ASU  /  Essays  /  Prompt 3

ASU: A Challenge You Will Help Resolve (Option C)

300-500 words

Identify a local, national, or global challenge - big or small - that you intend to play an active role in resolving. Be specific in explaining why this challenge is important to you, how it informed your selection of a field of study at ASU, and in what ways joining Barrett will prepare you to address this issue.
What it’s really asking

Name a challenge you genuinely care about, ideally a specific or local one, explain why it matters to you personally, link it to your intended major, and show how Barrett prepares you to act on it. This is for Barrett Honors applicants only; general ASU admission requires no essay. You choose one of three prompts.

Why they ask it

Barrett wants intellectual purpose tied to agency. This prompt tests whether your stated cause is real (rooted in your life) and whether you have a credible plan, not just good intentions.

Three ways in
Small beats global

Choose a specific or local problem you have actually touched over a big abstract one you have only read about.

Tie it to your major

Connect the challenge to your intended ASU field of study so the link feels earned, not bolted on.

Name your Barrett tools

Show how Barrett (the thesis, faculty mentors, honors courses) gives you the means to act on the problem.

✕  Weak opening

“Climate change is the greatest challenge facing our generation, and I want to help solve it.”

✓  Strong opening

“The creek behind my middle school flooded three Aprils in a row, and the third time it took the kindergarten playground with it.”

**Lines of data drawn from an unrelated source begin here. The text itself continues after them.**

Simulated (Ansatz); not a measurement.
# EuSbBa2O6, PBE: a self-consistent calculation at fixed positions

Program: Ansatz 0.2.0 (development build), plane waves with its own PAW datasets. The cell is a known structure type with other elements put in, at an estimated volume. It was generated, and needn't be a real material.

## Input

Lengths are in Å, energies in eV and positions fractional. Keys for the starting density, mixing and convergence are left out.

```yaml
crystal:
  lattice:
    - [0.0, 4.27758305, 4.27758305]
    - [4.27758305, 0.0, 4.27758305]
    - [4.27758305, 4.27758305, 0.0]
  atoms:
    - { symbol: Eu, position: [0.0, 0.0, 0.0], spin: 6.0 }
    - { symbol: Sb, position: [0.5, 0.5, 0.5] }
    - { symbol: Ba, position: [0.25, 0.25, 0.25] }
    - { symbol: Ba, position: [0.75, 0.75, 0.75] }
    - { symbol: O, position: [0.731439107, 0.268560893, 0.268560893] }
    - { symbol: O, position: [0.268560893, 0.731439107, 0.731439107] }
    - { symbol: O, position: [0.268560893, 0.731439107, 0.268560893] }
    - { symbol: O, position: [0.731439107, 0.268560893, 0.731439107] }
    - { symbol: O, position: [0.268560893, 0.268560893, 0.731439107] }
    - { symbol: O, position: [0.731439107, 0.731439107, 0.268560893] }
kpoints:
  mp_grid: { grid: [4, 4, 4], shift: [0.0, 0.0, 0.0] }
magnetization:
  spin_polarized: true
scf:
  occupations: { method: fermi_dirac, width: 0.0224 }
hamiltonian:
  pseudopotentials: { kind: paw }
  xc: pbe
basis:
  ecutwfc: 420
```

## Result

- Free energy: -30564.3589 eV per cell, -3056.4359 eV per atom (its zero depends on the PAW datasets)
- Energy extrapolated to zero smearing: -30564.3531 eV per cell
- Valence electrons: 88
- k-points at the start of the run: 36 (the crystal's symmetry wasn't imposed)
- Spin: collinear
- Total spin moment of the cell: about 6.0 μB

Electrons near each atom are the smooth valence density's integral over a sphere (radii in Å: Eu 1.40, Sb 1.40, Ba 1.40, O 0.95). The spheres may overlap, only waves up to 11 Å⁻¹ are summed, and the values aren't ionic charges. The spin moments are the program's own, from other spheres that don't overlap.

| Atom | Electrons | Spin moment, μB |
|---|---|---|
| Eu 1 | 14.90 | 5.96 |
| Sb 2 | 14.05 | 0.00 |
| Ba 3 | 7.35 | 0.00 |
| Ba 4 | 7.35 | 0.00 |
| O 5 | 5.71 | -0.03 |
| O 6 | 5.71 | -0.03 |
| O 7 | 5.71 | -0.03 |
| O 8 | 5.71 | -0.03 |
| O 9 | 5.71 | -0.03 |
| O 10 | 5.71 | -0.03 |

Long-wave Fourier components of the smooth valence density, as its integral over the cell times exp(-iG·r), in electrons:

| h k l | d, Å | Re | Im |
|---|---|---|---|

✦ Annotated example · Groundwater in the desert, and a major chosen for it. Written by EssayLens to teach, not a real applicant’s essay. Tap a highlighted line →
The challenge I intend to spend my life on is small enough to fit in a glass and large enough to decide whether my home state survives the century: groundwater. I grew up in Arizona, where the tap runs from an aquifer that is, in a sense, a savings account thousands of years old that we are spending faster than it refills.1This is not abstract for me. The summer I was fifteen, the well on my aunt's property outside Willcox went dry. Not metaphorically dry, actually dry, the pump pulling air while her almond trees browned. The state had no requirement to even measure how much water her agricultural neighbors were pumping. I remember thinking that you cannot manage what you refuse to count.2That sentence is why I am applying to study hydrology and water resource management at ASU rather than a more generic environmental program. ASU sits inside the problem. The Kyl Center for Water Policy and the School of Sustainability are not studying drought from a distance; they are doing it in a metropolitan area of five million people that runs on engineered water. I want to work on the unglamorous part: the measurement, modeling, and policy that turn an invisible underground resource into something a legislature can actually govern.3Barrett is where I expect to learn to do it rigorously rather than just earnestly. The honors thesis is the obvious draw: a multi-year original project, which is exactly the scale a real water question requires, since you cannot model an aquifer's recharge in a single semester. But I am almost more interested in the interdisciplinary core. Water is never only an engineering problem; it is law, economics, tribal sovereignty, and history at the same time.4Barrett's habit of forcing those disciplines into one conversation is the training I need, because the dry well in Willcox was never going to be solved by a better pump alone. It needed someone who could read a hydrograph and a water-rights statute in the same afternoon.5I do not expect to fix Western water in four years. I expect to leave Barrett able to measure it honestly, model it credibly, and argue for it persuasively in front of the kind of people who once told my aunt that nobody was required to count. That is the active role I intend to play, and Arizona is the only place I would want to learn to play it.6
  1. 1Names a specific, scoped challenge in the first sentence and stakes a personal claim on it. The savings-account framing makes an abstract issue concrete and shows the student can explain, not just cite, the problem.
  2. 2Anchors the global issue in one specific lived experience with a real place (Willcox) and a real consequence. The closing line ('you cannot manage what you refuse to count') is the student's own thesis and previews the field of study.
  3. 3Directly answers 'how it informed your selection of a field of study at ASU' and names specific, real ASU resources (Kyl Center for Water Policy, School of Sustainability). This is the concrete fit the prompt demands.
  4. 4Pivots to 'how joining Barrett will prepare you' with two specific honors features (the thesis and the interdisciplinary core) and explains why each one matches the nature of the challenge, not just that they exist.
  5. 5Ties the Barrett interdisciplinary point back to the opening anecdote, closing the loop so the school's structure is shown solving the student's specific problem.
  6. 6Closes with realistic humility about scope ('I do not expect to fix') paired with three concrete verbs of intended contribution, then loops back to the personal stake and to Arizona itself, reinforcing genuine fit.
Stuck? Start here
  • What problem have I actually touched in my own town or life, not just read about?
  • How does this challenge connect honestly to the major I want to study?
  • Which Barrett resource (the thesis, a faculty mentor, an honors course) would help me act on it?
Before you submit
  • My challenge is specific and rooted in my real experience.
  • I connected it clearly to my intended ASU major.
  • I named a concrete Barrett resource that prepares me to address it.